August 4, 2017

DIY Vintage Sewing Machine Base

Here is my tried and true method for vintage machine bases.

If you are not experienced with woodworking this will be hard to follow.

I'm and old Draftsman and this is how we work.

The result is not up to woodworking standards but is acceptable and easy.
It is a one hour project not including the three cotes of finish

Every machine is slightly different under the edge of the casting and this design method will likely require some chiseling or knifing of the edge where the casting interferes with the new base.

The handle holes are nice and should be put in before you assemble the parts.

At the lumber yard you'll need a 1 x 3 x 6 foot piece of Poplar (don't use better if you are inexperienced) and don't use Pine.

A 1 x 3 has actual dimensions of 3/4" x 2-1/2 or 0.75" x 2.5"... perfect for our job

The 2-1/2" should get every machine out there just high enough so that the casting feet are nicely clear of the table, (except for the Singers 101 and the 201, they need a full 3")

Draw this out on a piece of graph paper as shown
Assume you are going to triple check every dimension and go ahead and make a cardboard cut-out of the plan view to check the fit.

No amount of extra drafting, drawing, measuring, and thinking, will go to waste for this project, but you know this if you make patterns for sewing.

To Start:

  • Measure the length and width of your flat-bed

  • The inside of your wooden base is between 1/2" and 3/8" LESS THAN these two dimensions

  • On your drawing mark these two dimensions everything is based on these two dimensions

  • For the Front Piece you add 3/4 + 3/4 +  Inside Length

  • For the Back Piece the length IS the Inside Length

  • For the Sides you add 3/4 + Inside Width

  • The result is a minimum of end grain showing without getting into complex joinery

  • Glue and nail, screws are so big they will require wood plugs.
  • Check for squareness (measure across corners) if its not square tap, squeeze, or push till it is. If you don't it'll dry out of square and you will be very sorry. 

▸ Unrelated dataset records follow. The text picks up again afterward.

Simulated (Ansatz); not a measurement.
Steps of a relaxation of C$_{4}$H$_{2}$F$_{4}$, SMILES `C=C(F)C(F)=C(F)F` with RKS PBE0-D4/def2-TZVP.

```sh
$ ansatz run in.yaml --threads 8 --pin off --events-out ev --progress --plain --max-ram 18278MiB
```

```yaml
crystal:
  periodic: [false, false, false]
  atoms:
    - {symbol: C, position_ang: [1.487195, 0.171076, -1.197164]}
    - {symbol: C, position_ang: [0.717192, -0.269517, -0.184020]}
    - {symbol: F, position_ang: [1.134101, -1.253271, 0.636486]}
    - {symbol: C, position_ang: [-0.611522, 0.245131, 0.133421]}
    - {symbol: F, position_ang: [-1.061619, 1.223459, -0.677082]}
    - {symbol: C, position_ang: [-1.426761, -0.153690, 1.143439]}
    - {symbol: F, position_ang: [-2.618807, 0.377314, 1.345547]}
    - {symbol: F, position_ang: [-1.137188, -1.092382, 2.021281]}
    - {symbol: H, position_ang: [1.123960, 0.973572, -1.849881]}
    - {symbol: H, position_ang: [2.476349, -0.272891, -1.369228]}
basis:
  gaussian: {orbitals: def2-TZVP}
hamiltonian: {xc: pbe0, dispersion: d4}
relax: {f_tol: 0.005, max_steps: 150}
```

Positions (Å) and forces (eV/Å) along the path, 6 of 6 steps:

  • Bevel and sand all the edges and finish; I use three coats of Minwax water based Polycrylic, one to lift the grain and two to finish it. Sand 120 then 220, and 220 between coats. 


Yeah!

To mount the machine I use 4 dollops of clear silicone sealer so you can lift the machine either the by the head or by the base.


FYI the design changes if you have to lift the machine to change the bobbin like the Vigorelli

The only difference is to add a second Back Piece, lengthen the Sides 3/4" and (this is the hard part) locate and countersink the hinges from a cabinet. 




1 comment:

  1. Thanks so much! I have a couple of vintage machines that need bases and this is a blessing to me!